Ontario’s Anti-SLAPP legislation
SLAPP suits – or Strategic Lawsuits Against Public Participation – are actions brought by persons subject to public criticism in an effort to silence or intimidate their critics (who may often be of significantly lesser financial means). In 2015, in an effort to address the growing number of these types of suits, the Ontario Legislature enacted the Protection of Public Participation Act, 2015, which in turn introduced sections 137.1 to 137.5 to Ontario’s Courts of Justice Act (the CJA). Section 137.1 provides an expedited, summary mechanism for defendants of SLAPP suits to seek to have those actions dismissed in a relatively expedient and less expensive manner.

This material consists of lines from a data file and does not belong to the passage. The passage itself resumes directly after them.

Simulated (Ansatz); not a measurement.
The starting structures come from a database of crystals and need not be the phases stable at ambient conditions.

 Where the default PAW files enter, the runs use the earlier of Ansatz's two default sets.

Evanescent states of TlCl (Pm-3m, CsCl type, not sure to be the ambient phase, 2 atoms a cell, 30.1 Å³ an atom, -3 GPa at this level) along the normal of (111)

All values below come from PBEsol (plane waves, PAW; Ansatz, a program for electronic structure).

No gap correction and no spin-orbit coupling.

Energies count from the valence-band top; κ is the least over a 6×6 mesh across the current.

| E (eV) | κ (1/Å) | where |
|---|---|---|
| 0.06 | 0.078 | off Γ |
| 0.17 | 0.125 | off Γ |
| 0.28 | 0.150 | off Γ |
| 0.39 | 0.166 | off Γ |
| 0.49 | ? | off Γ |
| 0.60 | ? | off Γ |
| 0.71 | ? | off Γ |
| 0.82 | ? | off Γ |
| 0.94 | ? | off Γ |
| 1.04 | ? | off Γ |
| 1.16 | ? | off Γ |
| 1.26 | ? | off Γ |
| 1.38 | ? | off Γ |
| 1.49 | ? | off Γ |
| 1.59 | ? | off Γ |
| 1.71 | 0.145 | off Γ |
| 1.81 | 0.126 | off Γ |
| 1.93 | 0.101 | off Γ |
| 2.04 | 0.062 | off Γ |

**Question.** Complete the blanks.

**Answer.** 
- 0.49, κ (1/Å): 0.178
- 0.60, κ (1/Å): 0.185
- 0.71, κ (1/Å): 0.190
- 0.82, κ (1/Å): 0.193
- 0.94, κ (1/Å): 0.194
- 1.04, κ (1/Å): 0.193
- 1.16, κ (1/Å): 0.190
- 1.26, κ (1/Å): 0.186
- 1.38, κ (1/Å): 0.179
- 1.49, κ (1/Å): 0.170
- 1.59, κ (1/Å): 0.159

Section 137.1 of the CJA allows a defendant to move at any time after a proceeding is commenced for an order dismissing the proceeding. To have the proceeding dismissed, the defendant must first satisfy the judge that the proceeding arises from an expression made by the defendant that relates to a matter of public interest.
The onus then shifts immediately to the plaintiff, who must satisfy the judge that there are “grounds to believe” that:
- the proceeding has substantial merit; and
- the defendant has no valid defence in the proceeding.
The plaintiff must then also satisfy the judge that the harm likely to be suffered, or that has been suffered by the plaintiff as a result of the defendant’s expression, is sufficiently serious that the public interest in permitting the proceeding to continue outweighs the public interest in protecting that expression.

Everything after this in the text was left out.